IE 11 is not supported. For an optimal experience visit our site on another browser.

When deflation comes knocking ...

If you really believe deflation is likely to take hold of the U.S. economy, there are some investment options worth considering.  But financial planners advise sticking to your long-term strategy.
/ Source: msnbc.com

In the space of just a few short weeks, the possibility of widespread, lingering deflation has gone from a relatively obscure topic of academic debate to center stage in the arena of economic concerns. Does that mean you should consider changing your investment strategy?

Financial planners say they have been peppered with questions in recent weeks from clients trying to understand the potential implications of deflation — a lasting period of broad price declines not seen in this country since the Great Depression of the 1930s. But deflation is only one item on a long list of concerns for investors in a highly uncertain time for the economy and financial markets.

In general, planners advise investors to stay the course with whatever strategy they have devised to save for retirement, college or other personal goals. For younger investors with a high tolerance for risk, that might mean a portfolio 90 percent invested in the stock market. For older, more conservative investors it might mean a portfolio heavily salted with government, corporate and high-yield bonds.

“Diversification is paramount, especially in these times,” said Barry Glassman, a fee-based investment advisor with Cassaday & Co. in McLean, Va. “For every person who is worried about deflation, there is someone else worried about higher interest rates. It all depends on the time horizon.”

Options to consider
For investors who believe deflation is the most likely scenario over the next five to 10 years, there are investment options to consider.

One strategy might be to buy long-term Treasury securities. After all, in a deflationary environment, interest rates would sink even lower than their current, historically low levels. Investors who locked in long-term rates now would be poised to profit.

To follow that strategy to its logical conclusion, a truly bold investor would stockpile long-term zero-coupon bonds, which pay all their interest at maturity and rise sharply in value when interest rates fall.

“The classic play would be to buy the longest dated, lowest coupon you could buy,” said Stephen Barnes of Barnes Investment Advisory in Phoenix.

A similar strategy for a mortgage borrower would be to take out a one-year, adjustable-rate mortgage on the theory that rates will continue to drop. Businesses would avoid long-term commercial leases, betting that rents will come down.

It is telling that just as mortgage borrowers have been gravitating toward 30-year fixed contracts, most bond investors appear to be strenuously avoiding long-term securities and pouring resources instead into relatively short-term notes maturing in no more than three years. That is because the slightly higher returns of longer-term notes are far outweighed by the risks of rates going higher, which would drive down the value of the notes, said Glassman.
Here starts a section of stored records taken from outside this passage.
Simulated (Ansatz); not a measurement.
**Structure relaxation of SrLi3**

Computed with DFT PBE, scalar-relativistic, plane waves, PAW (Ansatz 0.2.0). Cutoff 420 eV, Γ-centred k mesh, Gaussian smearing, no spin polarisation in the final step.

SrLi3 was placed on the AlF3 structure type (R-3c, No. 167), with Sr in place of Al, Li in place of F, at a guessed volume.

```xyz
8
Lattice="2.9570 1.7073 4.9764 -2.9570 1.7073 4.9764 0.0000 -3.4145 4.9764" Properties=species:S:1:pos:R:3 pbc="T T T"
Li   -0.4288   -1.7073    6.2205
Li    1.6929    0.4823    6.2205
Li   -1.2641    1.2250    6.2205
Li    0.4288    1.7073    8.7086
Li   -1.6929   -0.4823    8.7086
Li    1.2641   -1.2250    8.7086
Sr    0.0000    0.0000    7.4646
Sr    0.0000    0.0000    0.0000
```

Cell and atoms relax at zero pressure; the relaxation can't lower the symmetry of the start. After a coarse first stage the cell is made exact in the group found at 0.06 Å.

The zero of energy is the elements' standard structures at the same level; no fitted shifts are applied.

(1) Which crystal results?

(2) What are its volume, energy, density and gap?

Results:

“The yield that we’re getting is not worth the risk,” he said. “Even if I did believe in deflation, I’m not sure I would go long because the risk is so high.”

Glassman is hardly alone in his skepticism about deflation.

While wholesale and retail prices fell in April, Federal Reserve Chairman Alan Greenspan described long-term deflation in congressional testimony Wednesday as a potentially serious but “minor” threat.

”(W)e have moved fairly considerably ... to recognize this not as an imminent, dangerous threat to the United States, but a threat that, even though minor, is sufficiently large that it does require very close scrutiny and maybe, maybe, action on the part of the central bank,” Greenspan said.

Bill Gross, the hugely influential PIMCO bond fund manager, told CNBC in an interview this week that he was buying five- and 10-year Treasury inflation-protected securities — or TIPS — making a big bet that inflation will be back in the 2 to 3 percent range “a few years down the road,” up from about 1.5 percent currently.

Stock investors also could make a few choices if they wanted to hedge against deflation, said Sam Stovall, chief investment strategist for Standard & Poor’s. Although the United States has no recent experience with deflation, Stovall studied returns on the Japanese stock market from 1995 to 2002, a period when the world’s second-largest economy was wracked by years falling prices, as it still is.

Only four of 10 sectors posted net gains over the eight-year period, with health care by far the leader at an average 8.8 percent annual return. The other stock categories in positive territory for the period were consumer discretionary products, with a 1.8 percent annual return rate, consumer staples at 1 percent and information technology at a scant 0.2 percent.

Stovall believes that some Japanese companies were able to avoid the worst ravages of deflation because they had a multinational customer base and were able to take advantage of rising demand — and prices — overseas. A deflationary spiral in the United States would probably be more global in nature, he said.

So even if health care, consumer staples and some other sectors were able to buck the deflation trend, most sectors of the economy would suffer. Banking and financial services likely would be especially hard hit, both by a downturn in borrowing and a narrowing of profit margins, or spreads, according to the S&P analysis.

“In general the feeling is if we do enter a deflationary spiral like the 1930s — which we don’t expect - there is no place to hide,” Stovall said.